These constraints are already known from the current research and should shape implementation:

  1. ComposeWindow.semanticsOwners and ComposePanel.semanticsOwners are public and should be the primary read path.
  2. SemanticsNode.id is only unique within a single SemanticsOwner. Public identifiers must be owner-scoped or compound.
  3. Popup discovery cannot assume separate windows. Extra semantics roots may appear within the same window, especially when Compose layers stay on the same canvas.
  4. HiDPI/AWT conversion is subtle. Compose semantics coordinates must be converted carefully before feeding Robot/AWT screen APIs.
  5. Embedded Swing-hosted Compose surfaces may not expose a usable native windowHandle, so window-targeted recording cannot be assumed everywhere.

Planned Responsibility Split

core

Expected long-term responsibilities:

  • window/surface tracking
  • semantics tree reading and normalization
  • owner/root-aware node identity
  • selector/query API
  • coordinate mapping between Compose, AWT, and Robot
  • Robot-backed interaction primitives
  • wait/synchronization semantics

server

Expected long-term responsibilities:

  • request/response DTOs
  • serialisation
  • embedded HTTP server
  • remote client

Keep server concerns out of the core data model unless they are genuinely transport-independent.

recording

Expected long-term responsibilities:

  • screen/region capture orchestration
  • platform recorder selection and helper extraction
  • recorder lifecycle and output plumbing

Keep native capture boundaries narrow and test the pure pieces separately from OS integration. The published spectre-recording jar is API/common-only; it must not contain generated native/... helper resources.

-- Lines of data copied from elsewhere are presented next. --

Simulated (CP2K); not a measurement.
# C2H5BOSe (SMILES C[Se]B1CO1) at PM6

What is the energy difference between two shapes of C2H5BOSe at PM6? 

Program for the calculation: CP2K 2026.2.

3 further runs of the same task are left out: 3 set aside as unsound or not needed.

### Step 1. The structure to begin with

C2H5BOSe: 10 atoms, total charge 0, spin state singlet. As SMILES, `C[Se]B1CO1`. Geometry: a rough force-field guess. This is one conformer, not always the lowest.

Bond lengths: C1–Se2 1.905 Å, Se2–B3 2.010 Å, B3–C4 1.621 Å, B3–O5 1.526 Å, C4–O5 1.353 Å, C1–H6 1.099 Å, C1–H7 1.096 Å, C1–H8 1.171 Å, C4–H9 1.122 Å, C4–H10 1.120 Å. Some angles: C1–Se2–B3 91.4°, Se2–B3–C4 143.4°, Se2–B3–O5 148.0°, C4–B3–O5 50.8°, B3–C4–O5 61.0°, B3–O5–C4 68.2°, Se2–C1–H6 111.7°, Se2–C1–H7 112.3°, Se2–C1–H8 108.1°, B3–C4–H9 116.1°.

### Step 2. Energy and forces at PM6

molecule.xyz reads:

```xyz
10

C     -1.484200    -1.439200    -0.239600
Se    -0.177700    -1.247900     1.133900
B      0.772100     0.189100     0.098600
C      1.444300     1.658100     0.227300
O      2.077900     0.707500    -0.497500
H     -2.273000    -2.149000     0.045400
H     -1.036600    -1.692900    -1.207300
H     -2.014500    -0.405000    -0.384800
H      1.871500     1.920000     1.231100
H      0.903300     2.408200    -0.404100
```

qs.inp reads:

recording-macos, recording-linux, and recording-windows

Expected long-term responsibilities:

  • publish runtime-only helper resources for the recording API
  • keep native binary payloads out of spectre-recording and its sources jar
  • mirror the runtime resource paths the extractors probe: native/macos/spectre-screencapture, native/linux/<arch>/spectre-wayland-helper, and native/windows/<arch>/spectre-window-capture.exe

Current backends:

  • FfmpegRecorder — deprecated legacy explicit region capture via a system ffmpeg binary, with the input device picked per OS by FfmpegBackend.detect(): avfoundation on macOS, gdigrab on Windows, and legacy explicit x11grab on Linux Xorg. (Linux Wayland is rejected here; use the portal-backed Linux helper path instead.)
  • windows.WindowsGraphicsCaptureRecorder — Windows-only MP4 capture via the shared .NET Windows Graphics Capture helper packaged by :recording-windows for x64 and arm64. Window mode follows movement automatically and ignores occluders; region mode records a fixed monitor rectangle and is also used for fullscreen recording.
  • FfmpegWindowRecorder — deprecated legacy explicit Windows-only window-targeted capture via gdigrab title=. Window movement is followed automatically; occlusion doesn't matter.
  • windows.WindowsWindowScreenshotter — Windows-only still window screenshots via a shared framework-dependent .NET Windows Graphics Capture helper packaged by :recording-windows for x64 and arm64.
  • LinuxX11Recorder — Linux Xorg/Xvfb region and named-window capture via the spectre-recording-linux helper and GStreamer ximagesrc.
  • LinuxNativeScreenshotter — Linux still screenshots via the same helper: GStreamer ximagesrc on Xorg/Xvfb, and one-frame portal/PipeWire capture on Wayland.
  • FfmpegRegionScreenshotter — deprecated legacy explicit Linux X11 still screenshot fallback via one-frame x11grab region capture; the target must be visible and frontmost because this is not true window capture.
  • screencapturekit.ScreenCaptureKitRecorder — macOS-only window-targeted and region capture via a Swift helper (recording/native/macos/). The helper is built by Gradle on macOS, staged under recording/build/generated/screenCaptureHelper/..., and packaged by :recording-macos.
  • screencapturekit.ScreenCaptureKitScreenshotter — macOS-only still window screenshots through the same Swift helper in --mode screenshot.
  • portal.WaylandPortalRecorder — Linux Wayland capture via xdg-desktop-portal's ScreenCast interface, driven by a Rust helper (recording/native/linux/spectre-wayland-helper) packaged by :recording-linux. The helper hands the PipeWire FD to gst-launch-1.0.
  • AutoRecorder — high-level router that picks per call from startWindow(...) / startRegion(...) + OS detection: Wayland portal first, then macOS SCK for window and region capture, Windows Graphics Capture for window and region capture, and Linux helper capture for Linux Xorg/Xvfb window and region capture.
  • AutoScreenshotter — high-level still screenshot router: macOS SCK window source, Windows Graphics Capture, and Linux helper still capture on Xorg/Xvfb and Wayland.

testing

Expected long-term responsibilities:

  • JUnit rules/extensions
  • reusable fixtures for validation of public APIs
  • focused contract-test helpers for transport, selectors, and geometry

sample-desktop

Expected long-term responsibilities:

  • tiny exploratory app for manual spike validation
  • reproducible surfaces for popup, focus, scrolling, and coordinate tests

Do not let the sample app become a dumping ground for production logic.

sample-intellij-plugin

A minimal IntelliJ plugin used to validate that Spectre's in-process automator works against IDE-hosted Compose surfaces (Jewel-on-IntelliJ tool windows). The plugin is never published — it exists only for runIde validation against #13's checklist (popup discovery and ComposePanel semantics in the IDE-hosted case). Same constraint as sample-desktop: do not move production logic here.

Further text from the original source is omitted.